Deep Learning Theory

Deep Learning Theory



Data Science, Machine Learning, Deep Learning, Artificial intelligence… These words are often used interchangeably in different contexts and not always precisely. Therefore, before we continue with our particular use case, we will provide you with a brief introduction into the difference between “traditional” machine learning methods and Deep Learning-based techniques. Subsequently we will introduce you to the main neural network types that are used in deep learning, and explain you we selected the appropriate type for use in the context of remaining useful lifetime prediction.

When starting on a data science problem, you usually need to start with finding the answer to a number of questions before starting the hands-on work on the data. Without understanding the use case, even the best data science model will not help. In most cases, a particular business problem can mapped onto one of the following data science tasks. A first question to answer in that respect is which type of outcome is expected from the use case owner.

Is the aim to predict a category, such as ‘normal’, ‘degrading’ or ‘failed’? If yes, the next question to answer is whether labelled data is available or not. Labelled data is data for which examples are available that are annotated by a domain expert with one the classes to predict. Put differently, for each data point or set of data points, a class is defined. Usually, the number of unique classes is rather small. This data will be used by the algorithm for training a model. Once trained, it can be evaluated on a test data set, for which the classes are known but will not be visible to the model. Evaluating the ratio of correctly predicted classes gives a measure of the quality of the model. Often used algorithms for classification are k-Nearest Neighbors, Decision Trees or Support Vector Machines.

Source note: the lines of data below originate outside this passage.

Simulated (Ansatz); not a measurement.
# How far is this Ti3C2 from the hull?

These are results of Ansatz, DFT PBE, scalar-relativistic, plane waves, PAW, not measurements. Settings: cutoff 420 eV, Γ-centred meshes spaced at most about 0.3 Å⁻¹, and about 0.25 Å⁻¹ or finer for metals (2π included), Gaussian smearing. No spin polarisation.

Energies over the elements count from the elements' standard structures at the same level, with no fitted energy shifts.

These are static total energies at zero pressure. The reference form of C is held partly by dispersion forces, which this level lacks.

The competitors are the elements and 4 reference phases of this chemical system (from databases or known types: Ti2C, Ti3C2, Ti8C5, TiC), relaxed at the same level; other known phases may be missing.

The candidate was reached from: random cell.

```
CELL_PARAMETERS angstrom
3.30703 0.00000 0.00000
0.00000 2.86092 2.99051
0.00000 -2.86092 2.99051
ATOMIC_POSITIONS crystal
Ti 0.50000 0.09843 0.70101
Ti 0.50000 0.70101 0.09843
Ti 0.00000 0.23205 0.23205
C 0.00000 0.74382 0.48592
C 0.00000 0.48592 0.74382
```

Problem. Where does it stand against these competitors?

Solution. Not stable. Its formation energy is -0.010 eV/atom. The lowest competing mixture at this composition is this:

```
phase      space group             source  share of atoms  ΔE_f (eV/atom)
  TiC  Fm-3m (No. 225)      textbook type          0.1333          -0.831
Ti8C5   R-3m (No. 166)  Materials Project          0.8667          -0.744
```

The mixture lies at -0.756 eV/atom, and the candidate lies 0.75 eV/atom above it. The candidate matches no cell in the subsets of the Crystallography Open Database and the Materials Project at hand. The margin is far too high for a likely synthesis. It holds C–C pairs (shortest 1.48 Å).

But what can we do if we don’t have information available on possible classes? In that case, introducing a similarity between the examples that you have available makes it possible to cluster different data points into groups. These groups can then be used to gain deeper insights into the data, and in some cases can be mapped to particular classes. Partition-base clustering, hierarchical clustering or density-based clustering are often used techniques for this purpose.

The situation is different in case a numerical value should be predicted. It is similar to the classification task, but the prediction range is continuous. For these so-called regression tasks, Ordinary Least Squares or Support Vector Regression are often used.

If the goal is neither to predict a class nor a numerical value, but rather a future state, one typically turns to graphical modelling algorithms order to predict these states. These techniques also allow one to include the available background knowledge into the modelling process. Examples of graphical modelling techniques are Hidden Markov Models and Bayesian Networks.

To make the difference between the single categories a bit clearer, we discuss some examples:

  • In case no labelled data is available, clustering of data points can provide insights in different modes in the data. An example is a performance benchmarking of industrial assets. Let’s assume the data to analyze comes from a wind turbine park. When looking at several measurements, like for example of the power curve, the wind speed, and the wind direction, we can identify different modes in which the single wind turbines are operating.
  • In contrast, assume that we are interested in the expected power production of a particular wind turbine in the following days for which we have a weather forecast. We can use this information as input variables for a regression model and therewith predict the power production.
  • If labels are attached to the gathered data, for example on the root cause of particular sensor failures, a classification algorithm can be used to train a model that is able to determine which fault is associated with a certain set of sensor readings.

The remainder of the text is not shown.